0

I ran valgrind to one of my open-source OpenCL codes (https://github.com/fangq/mmc), and it detected a lot of memory leaks in the OpenCL host code. Most of those pointed back to the line where I created the context object using clCreateContextFromType.

I double checked all my OpenCL variables, command queues, kernels and programs, and made sure that they are all properly released, but still, when testing on sample programs, every call to the mmc_run_cl() function bumps up memory by 300MB-400MB and won't release at return.

you can reproduce the valgrind report by running the below commands in a terminal:

git clone https://github.com/fangq/mmc.git
cd mmc/src
make clean
make all
cd ../examples/validation
valgrind --show-leak-kinds=all --leak-check=full ../../src/bin/mmc -f cube2.inp -G 1 -s cube2 -n 1e4 -b 0 -D TP -M G -F bin

assuming you system has gcc/git/libOpenCL and valgrind installed. Change the -G 1 input to a different number if you want to run it on other OpenCL devices (add -L to list).

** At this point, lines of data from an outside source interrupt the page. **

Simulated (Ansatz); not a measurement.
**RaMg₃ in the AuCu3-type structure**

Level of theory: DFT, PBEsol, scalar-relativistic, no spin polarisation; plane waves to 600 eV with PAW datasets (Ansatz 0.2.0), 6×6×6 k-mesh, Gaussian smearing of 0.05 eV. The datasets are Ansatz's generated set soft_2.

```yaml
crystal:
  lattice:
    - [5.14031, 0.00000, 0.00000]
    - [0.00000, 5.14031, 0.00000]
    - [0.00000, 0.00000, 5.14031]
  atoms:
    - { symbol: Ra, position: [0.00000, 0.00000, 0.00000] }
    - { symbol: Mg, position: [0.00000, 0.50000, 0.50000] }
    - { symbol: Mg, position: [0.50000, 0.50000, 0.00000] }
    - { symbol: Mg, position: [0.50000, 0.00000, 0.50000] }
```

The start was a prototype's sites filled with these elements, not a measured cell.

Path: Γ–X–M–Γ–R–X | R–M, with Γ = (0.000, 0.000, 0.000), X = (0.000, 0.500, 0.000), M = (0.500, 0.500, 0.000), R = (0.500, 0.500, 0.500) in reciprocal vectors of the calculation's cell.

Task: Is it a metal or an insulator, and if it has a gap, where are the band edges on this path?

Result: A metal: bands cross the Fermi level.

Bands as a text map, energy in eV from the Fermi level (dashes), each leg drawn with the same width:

In the below table, I list the repeated count of each valgrind detected leaks on an NVIDIA GPU (TitanV) on a Linux box (Ubuntu 16.04) with the latest driver+cuda 9.

Again, most leaks are associated with the clCreateContextFromType line, which I assume some GPU memories are not released, but I did released all GPU resources at the end of the host code.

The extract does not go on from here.